- Basic knowledge of Arm Treasure Data.
- Basic knowledge of Presto query engine.
Only specifying the columns you need
Actual data in Treasure Data is stored as a columnar storage format, which is optimized for the query using only specific columns. So restricting accessed columns can improve your query performance significantly. Please specify the needed columns instead of using a wildcard (*).
[GOOD]: SELECT time,user,host FROM tbl [BAD]: SELECT * FROM tbl
Leveraging Time-based partitioning
All imported data is automatically partitioned into hourly buckets, based on the ‘time’ field within each data record. By specifying the time range in your query, you can avoid reading unnecessary data and can thus speed up your query significantly.

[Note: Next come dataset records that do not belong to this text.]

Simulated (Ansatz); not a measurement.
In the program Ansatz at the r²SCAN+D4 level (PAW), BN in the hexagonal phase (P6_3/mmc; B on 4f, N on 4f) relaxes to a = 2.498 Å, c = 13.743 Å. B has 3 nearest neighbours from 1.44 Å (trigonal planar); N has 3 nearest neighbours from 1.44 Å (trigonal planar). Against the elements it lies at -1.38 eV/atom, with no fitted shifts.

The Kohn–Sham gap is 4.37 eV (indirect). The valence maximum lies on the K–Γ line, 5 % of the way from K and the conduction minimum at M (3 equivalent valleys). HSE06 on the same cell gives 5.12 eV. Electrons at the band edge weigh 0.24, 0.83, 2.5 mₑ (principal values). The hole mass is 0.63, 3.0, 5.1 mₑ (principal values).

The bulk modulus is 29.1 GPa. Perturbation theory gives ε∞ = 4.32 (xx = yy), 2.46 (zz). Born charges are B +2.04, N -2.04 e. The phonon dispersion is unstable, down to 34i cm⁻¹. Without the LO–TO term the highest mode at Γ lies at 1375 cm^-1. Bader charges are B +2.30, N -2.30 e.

1.) WHERE time <=> Integer
When the ‘time’ field within the WHERE clause is specified, the query parser will automatically detect which partition(s) should be processed. Please note that this auto detection will not work if you specify the time with
float instead of
[GOOD]: SELECT field1, field2, field3 FROM tbl WHERE time > 1349393020 [GOOD]: SELECT field1, field2, field3 FROM tbl WHERE time > 1349393020 + 3600 [GOOD]: SELECT field1, field2, field3 FROM tbl WHERE time > 1349393020 - 3600 [BAD]: SELECT field1, field2, field3 FROM tbl WHERE time > 13493930200 / 10 [BAD]: SELECT field1, field2, field3 FROM tbl WHERE time > 1349393020.00 [BAD]: SELECT field1, field2, field3 FROM tbl WHERE time BETWEEN 1349392000 AND 1349394000
An easier way to slice data is to use TD_TIME_RANGE UDF.
[GOOD]: SELECT ... WHERE TD_TIME_RANGE(time, '2013-01-01 PDT') [GOOD]: SELECT ... WHERE TD_TIME_RANGE(time, '2013-01-01', NULL, 'PDT') [GOOD]: SELECT ... WHERE TD_TIME_RANGE(time, '2013-01-01', TD_TIME_ADD('2013-01-01', '1day', 'PDT'))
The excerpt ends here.